To most people, the idea of open borders seems like a radical idea. And of the people most vehemently opposed to it these days, conservatives top the list. But if a run-of-the-mill conservative were to take the philosophical underpinnings of his politics into account, he would find that he too should be calling for open borders. For what is our system of border management but the socialistic central plan that all conservatives know is doomed to failure?
Conservatives usually have little difficulty grasping the pragmatic and moral superiority of a free market. Under the guidance of the invisible hand, goods and services are distributed to those who value them most. Any inefficient participant in the process is quickly cast aside for lack of profit; to succeed, he must find a niche in the economy where his services are more highly valued by consumers. This free-market process continually makes a society more prosperous.

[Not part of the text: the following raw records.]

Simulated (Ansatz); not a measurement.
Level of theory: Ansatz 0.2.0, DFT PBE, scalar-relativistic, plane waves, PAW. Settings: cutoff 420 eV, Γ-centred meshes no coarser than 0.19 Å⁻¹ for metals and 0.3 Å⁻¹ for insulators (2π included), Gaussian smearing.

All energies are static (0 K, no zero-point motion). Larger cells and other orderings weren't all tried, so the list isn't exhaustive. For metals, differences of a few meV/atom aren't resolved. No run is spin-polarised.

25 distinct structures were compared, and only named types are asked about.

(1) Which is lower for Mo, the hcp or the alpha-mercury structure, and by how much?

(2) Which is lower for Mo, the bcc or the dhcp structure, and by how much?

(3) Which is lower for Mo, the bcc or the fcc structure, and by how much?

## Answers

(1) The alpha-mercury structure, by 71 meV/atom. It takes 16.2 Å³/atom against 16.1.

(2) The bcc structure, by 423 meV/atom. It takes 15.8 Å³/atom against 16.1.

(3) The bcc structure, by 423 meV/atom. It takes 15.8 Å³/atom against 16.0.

Among the pantheon of conservative intellectuals, not many stand above the Nobel laureate economist Friedrich A. Hayek. A little more than 50 years ago, his essay “On the Use of Knowledge in Society” explained in the most eloquent way why central planning is impossible. The capabilities just don’t exist for government officials to gather every bit of information necessary to make the calculations for the efficient distribution of anything. There are too many market participants and too many changing local market situations for any person or committee to plan the market for the simplest of goods.
On the other hand, a free market gathers all of this information automatically and displays it for everyone to see through the price system. The price system is the message-delivering process of the free market. It tells producers when to produce and consumers when to conserve.
In addition to being efficient, a free market is the only moral way for society to exist. Why should any person or government have the right to tell anyone else what to do with his property, assuming that person doesn’t violate another’s rights in the process? There is simply no other way to live.
The principles of the free market apply to economic goods across the board. Baseball tickets, accounting services, milk, automobiles, grass seed, electricity, parks, et cetera, are all better supplied by the market rather than by a government agency. As long as property rights are defined for any given object, the free market will produce it and distribute it best. There is no reason this should not apply to the labor market as well.
So why do conservatives have such a blind spot when it comes to immigration? After all, the property rights are clearly defined, for conservatives surely know that the starting point for all property rights is that an individual owns himself. And all people make up the market for labor. Here we have a market and clearly defined property rights. The free market would clearly provide the best solution to any shortage or oversupply of labor that confronts the market. Yet when it comes to people, conservatives want government to do the planning and controlling.
All conservatives know how disastrous it can be to mess with the pricing mechanism through price controls. We all remember those gas lines, right? So how is it the conservative can be so adamantly against price controls, yet be vehemently in favor of controlling the labor market?
The worst part of immigration control is not the economic inefficiency and perverse results, but the severely adverse effects it has on people. People die because of immigration controls. At least when price controls are put on gasoline, some of the worst effects are that long lines form. But in the case of immigration controls, people seeking a higher standard of living sometimes die crossing deserts and oceans trying to achieve it.
Conservatives should see immigration control for what it is: a power-centralizing, nanny-state program of an increasingly powerful federal government. Market interventions like this simply won’t work and this particular one kills people. We should abandon immigration central planning completely.